Another question the builder should ask when choosing an HOA management company is its philosophy in handling construction defects and litigation.
Two problems need to be avoided.
First, the HOA management company must advise and represent the homeowners in resolving construction problems with the builder. This position is difficult at best because the HOA management company was originally hired by the builder. The HOA management company must advise the homeowners about beneficial courses of action in how to resolve construction problems and defects without appearing to take the side of the builder.
The second problem is a direct extension of the first. The HOA management company should advise the homeowners to use legal remedies only as a last resort in getting construction defects resolved. The HOA management company must properly advise the homeowners to avoid an “ambulance chaser” construction defects lawyer who might find all sorts of defects that really do not exist…or magnify defects that do exist out of all proportion…and entice homeowners with the prospect of a large monetary judgment.
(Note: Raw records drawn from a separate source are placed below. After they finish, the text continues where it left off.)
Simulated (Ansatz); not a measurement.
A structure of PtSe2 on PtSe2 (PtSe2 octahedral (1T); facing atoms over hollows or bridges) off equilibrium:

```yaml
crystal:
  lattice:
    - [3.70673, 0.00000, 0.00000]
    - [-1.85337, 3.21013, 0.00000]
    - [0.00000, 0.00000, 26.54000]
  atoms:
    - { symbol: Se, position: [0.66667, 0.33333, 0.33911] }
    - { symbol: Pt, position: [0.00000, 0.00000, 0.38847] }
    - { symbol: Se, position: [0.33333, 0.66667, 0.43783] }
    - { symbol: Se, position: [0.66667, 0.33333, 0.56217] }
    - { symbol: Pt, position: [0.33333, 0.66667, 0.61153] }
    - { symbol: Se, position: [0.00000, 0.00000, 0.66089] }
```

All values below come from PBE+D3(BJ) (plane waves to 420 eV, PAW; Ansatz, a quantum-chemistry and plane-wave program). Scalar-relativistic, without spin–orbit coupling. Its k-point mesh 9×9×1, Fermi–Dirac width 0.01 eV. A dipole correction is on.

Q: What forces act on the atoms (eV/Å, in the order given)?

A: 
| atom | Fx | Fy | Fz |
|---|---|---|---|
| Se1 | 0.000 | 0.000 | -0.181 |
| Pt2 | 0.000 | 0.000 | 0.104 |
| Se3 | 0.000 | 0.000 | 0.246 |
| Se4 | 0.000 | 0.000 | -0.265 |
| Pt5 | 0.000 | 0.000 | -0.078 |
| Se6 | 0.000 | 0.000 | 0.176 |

I once heard the true story of a large condominium project that had legitimate construction defects of settlement cracks and retaining wall waterproofing problems. The HOA…on advice from their defects attorney…successfully sued the builder for $20 million. The builder then went bankrupt, and the builder’s insurance policy was good for only $2 million.
Because the HOA sued the builder, the $20 million worth of construction defects became public record…but the $2 million recovered through the insurance company was not enough to make the required repairs. Each homeowner then had to legally disclose that the $20 million of construction defects still remained within the project to be repaired…when attempting to sell their units. This legal obligation and duty to disclose these unrepaired defects made it difficult to sell the units.
The person trying to resolve this dispute between the builder and the HOA said the list of alleged defects could be organized into three different columns.
The first column consisted of real construction defects that needed fixing by the builder. The second column consisted of defects magnified out of proportion…making minor problems appear larger than they were. The third column consisted of alleged defects that either did not exist or would not even have been complained about by the homeowners if it were not for the previous two groups of complaints.
This person estimated that the legitimate defects could have been repaired within the $2 million of insurance coverage…if the situation at the outset had not been inflated by the defects lawyer, if a lawsuit had not been started, and if the builder had been allowed to make the legitimate repairs.
The best approach for the HOA management company should be to advise the HOA that if a lawyer is needed to resolve construction defects issues, the lawyer should be retained to only render an opinion at first.
Once the HOA decides to start a lawsuit, the homeowners need to know they might have to disclose the existence of suspected construction defects when attempting to sell their units.
The HOA also runs the risk of obtaining a judgment in excess of the insurance coverage amount…thus resulting in a special assessment to each homebuyer to make up the monetary difference between the insurance coverage and the amount required to repair the construction defects.